But I do wonder how much of it is about different uses of words by different people. I do have an internal monologue when I want to build sentences, eg crafting a sentence for writing or just imagining talking to someone and trying to convince them as if practicing arguments for a debate (though decidedly not hallucinating someone to talk to). Or when trying to serialize so explicit steps I need to do, I may list them verbally in my mind.

I may call this a conversation with an entity, but actually I feel I'm just talking to myself. I identify with the speaker. I guess, and I'm trying now, I can sort of feel as if the stream of sentences is coming from a different entity.

It might be that we have very similar (though not equal) experiences we just use different terms and stories to make sense of them.

There's a book that argues that Ancient Greeks in the time of Homer also believed their gods talked to them and it might have been something like this. And that the idea of an individual free-will autonomous singular human is a relatively modern cultural concept.



> But I do wonder how much of it is about different uses of words by different people.

There are qualitative differences, however. I think a better question would be not how vivid the imagined shape is, but how connected and contextual it is.

Someone might imagine a 6 red star and stop at that, someone might imagine a 3 star, but with the whole Kremlin tower attached on a snowy night with distant car sounds.

Testable things i found are looking for reactions. Imagine yourself at the beach, standing half immersed in the sea, enjoying the view, then something grabs your leg underwater.

-Did you flinch, or was these just words? Some people would, since they are contextually immersed in the scene.

-Can you answer side questions, like how calm the sea was, were you looking towards the land or the horizon, were there any birds in the sky, and so on? Some people can, because they were visualizing the scene, some people won't unless prompted, since they were constructing the scene.

In the similar vein, do you project your imagination over the world around you? People who do tend to not comprehend how you can lose things, like forgetting where you parked your car.


I do think there is something to this, but it's exceedingly difficult to communicate about the differences.

For example English is not my native language and even though I'm basically fluent as far as understanding any TV show or reading books goes, but I still notice it doesn't reach me as viscerally as speech in my native language. It's blunted, it's like touching things with gloves on. So there is some sort of vividness of ideas, but it's hard to describe.

I think people who claim they can visualize something don't actually pixel for pixel visualize it. I read about some study where these people only realized this when followup questions came. I think you can excite your neurons to represent the visual concept of a house without having to expend all the effort to actually create all the parts, decide on the color of window frames, all the small details.

Overall I'm torn. I guess there are differences and we should listen to descriptions like these. On the other hand, I also know how unreflective and un-introspective average people can be.


"-Can you answer side questions, like how calm the sea was, were you looking towards the land or the horizon, were there any birds in the sky, and so on? Some people can, because they were visualizing the scene, some people won't unless prompted, since they were constructing the scene."

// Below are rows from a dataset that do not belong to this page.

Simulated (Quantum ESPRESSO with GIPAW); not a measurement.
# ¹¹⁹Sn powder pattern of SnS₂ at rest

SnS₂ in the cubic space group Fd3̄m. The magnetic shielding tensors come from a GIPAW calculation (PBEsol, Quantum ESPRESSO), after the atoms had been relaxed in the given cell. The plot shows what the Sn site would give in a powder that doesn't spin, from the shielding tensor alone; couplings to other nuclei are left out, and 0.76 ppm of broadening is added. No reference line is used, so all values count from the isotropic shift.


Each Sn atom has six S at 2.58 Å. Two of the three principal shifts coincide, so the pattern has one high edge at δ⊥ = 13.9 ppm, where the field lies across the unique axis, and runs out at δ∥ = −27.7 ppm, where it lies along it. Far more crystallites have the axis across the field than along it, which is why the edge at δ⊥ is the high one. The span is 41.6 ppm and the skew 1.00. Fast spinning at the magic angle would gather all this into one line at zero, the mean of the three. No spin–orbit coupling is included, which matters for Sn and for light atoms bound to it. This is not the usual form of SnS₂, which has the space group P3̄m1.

- this is exactly it. I seem to be unable to visualize things in my mind. If someone asks me to visualize a beach, I can create a description of a beach and know what exists on the beach, I am able to give an verbal explanation of it. However I do not at any moment see it, nor do I have insight into the beach that I didn't construct. I don't notice that there is a hotel in the distance, but I can think about it and add it in the description. I feel this is very different to what apparently majority of people can do.


Do you find the following exercises difficult? http://www.geom.uiuc.edu/docs/education/institute91/handouts...


Hm, not at the speed of reading. Takes a bit of slowing down to get some.

A complication is that a lot of these are from elementary school geometry books, so i tend to just remember the answer before getting a chance to look at it.


Can you imagine each Tetris shape, one after the other, in some kind of spatial way? Can you "make" the L shaped one sit on its short side then lie down on the long side?


Sure. And it makes a clang as it falls.

Can't quite play tetris, however - i start to lose track of the pieces once there are like 5-10 of them.


I can think about L shaped one standing upright or lying down on the long side. I don't see them though.


Can you do this? "You see the silhouette of a cube, viewed from the corner. What does it look like?"

Or mark the edges of a cube into thirds, and cut off each of its corners back to the marks. What does the result look like? Can you mentally rotate this shape around?


I don't really see anything. If I attempt to visualize a cube from the corner, I can maybe say I can see the corner and three edges leading from it (to be honest, it's hard to say that I truly see it, but maybe a vague outline of three lines). I don't see the remainder of the cube.

If I try to imagine a cube, and then mark the edges into thirds, I cannot imagine what remains when I cut off corners back to the mark. And the cube itself is more of an idea of a cube rather than visual representation.

I cannot mentally rotate the shape as I do not see a shape.

I'm sure it's hard to believe, but trust me, it's hard for me to believe people can visualize in the way people describe.


Yes I do. Since I can't visualize a triangle in my head, it's hard to visualize what is left over when I cut off at thirds.

The link states that this can be trained. Is that your experience as well?


Do you see any sort of visual imagery when dozing off to sleep? Have you ever played a lot of some visually repetitive game, like Minesweeper, Tetris, Bejeweled etc? I find that if I play a lot of those (hours) then at night when I shut my eyes I can't get rid of visualizations of these shapes in my mind, it's even kind of annoying.


For reference, this is what happens to me. If I spend a few hours playing a particular videogame, its imagery "burns into" my mind - when I close my eyes, I can see recurring patterns from the game (like ground textures or UI elements); if I'm tired, that's an easy way to get me to high level 3 on the "starn scale". The effect disappears after I sleep for a few hours.